The Afghan, American and British Forces are now on the offensive in the Pashtun regions of Southeastern Afghanistan. The Taliban is taking a beating. The new Afghan COIN strategy is working, although it is not receiving much attention as the Iraq.
NATO has made significant headway into the tribal regions. Provincial Reconstruction Teams are expanding and working with the locals while conventional forces clear and hold regions throughout the south.
The new strategy is paying off. The offensive has killed a large number of Taliban members and destroyed the Taliban’s “Spring Offensive” before it even started.
A few months ago, the Americans killed Mullah Dadullah, the top Afghan Taliban leader. This week, they may have killed the new Taliban leader, Mansour Dadullah, along with a hundred others.
More importantly, there is a surge of Afghan, British, and American troops into the Pashtun regions. The British are moving into Helmand and securing one of the more dangerous provinces. The Afghan Army is now large enough to play a major role in the counterinsurgency as well.
From the New York Times:
Yet despite the presence of thousands of Taliban fighters, and some tough fighting still ahead, British military commanders here say they believe they have turned a significant corner. In recent months they have succeeded in pushing the Taliban back and keeping them out of a few strategic areas.
At the same time, they say, popular support for the insurgents is eroding.
As NATO forces have become better established and more numerous in southern Afghanistan, American forces have been able to deploy more troops in the east. There, they are also reporting gains in some border areas. All of this has helped NATO forces take the offensive against the Taliban, rather than fighting from their back foot, as they were forced to do last year, and gain local confidence.
What has made the difference here, the British say, is a shift in their tactics and a doubling of force numbers, to nearly 6,000 today, with more troops on the way.
The British have now been able to focus on their original counterinsurgency plan, which was to create “inkblots,” or secure zones around the main towns, and gradually expand security outward. In this way they are starting reconstruction projects in the provincial capital, Lashkar Gah, the town of Gereshk on the main road, and now Sangin…
Helmand is very significant as it the major center of opium production in the country. It produces up to 42% of the region’s opium and the drug lords were well entrenched. If the British can take the province, they cut off the Taliban’s most vital financial resource.
And as the British, Australians and Afghans secure the south and interior of Afghanistan, more Americans will be freed to secure the Eastern provinces that border Pakistan. This will allow the Americans and Pakistanis to constrict the Taliban in Waziristan.
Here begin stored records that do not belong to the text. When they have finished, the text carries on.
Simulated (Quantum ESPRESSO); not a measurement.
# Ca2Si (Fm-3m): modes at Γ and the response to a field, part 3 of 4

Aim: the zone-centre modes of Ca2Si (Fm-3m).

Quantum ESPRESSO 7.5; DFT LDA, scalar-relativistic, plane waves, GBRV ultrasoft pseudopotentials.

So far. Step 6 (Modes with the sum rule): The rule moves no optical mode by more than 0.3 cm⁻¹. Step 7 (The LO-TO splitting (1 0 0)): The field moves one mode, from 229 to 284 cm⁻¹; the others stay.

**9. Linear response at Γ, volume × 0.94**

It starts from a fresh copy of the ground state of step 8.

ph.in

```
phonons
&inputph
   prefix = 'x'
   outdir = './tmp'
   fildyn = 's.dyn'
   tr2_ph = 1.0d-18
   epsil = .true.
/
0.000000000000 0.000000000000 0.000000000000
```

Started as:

This is a departure from the problems in Afghanistan between 2002-2006. Afghanistan was in much worse shape than Iraq. During this period, the Americans cleared the areas of the Taliban and left the areas to warlords. The old strategy focused on forming a new central government in Kabul and training an Afghan Army, while the warlords governed the provinces. Cynically, I can argue that this was temporarily wise as the warlords held the Taliban and each other in check.
Today conditions are ripe to exploit the Taliban weakness and use the new Afghan Army. The population is turning against the insurgents as the coalition is becoming strong enough to occupy the south. This COIN strategy has a reasonable chance at success, but it is conditional on Pakistani action against the Taliban on the other side of the border. We can hope for the best.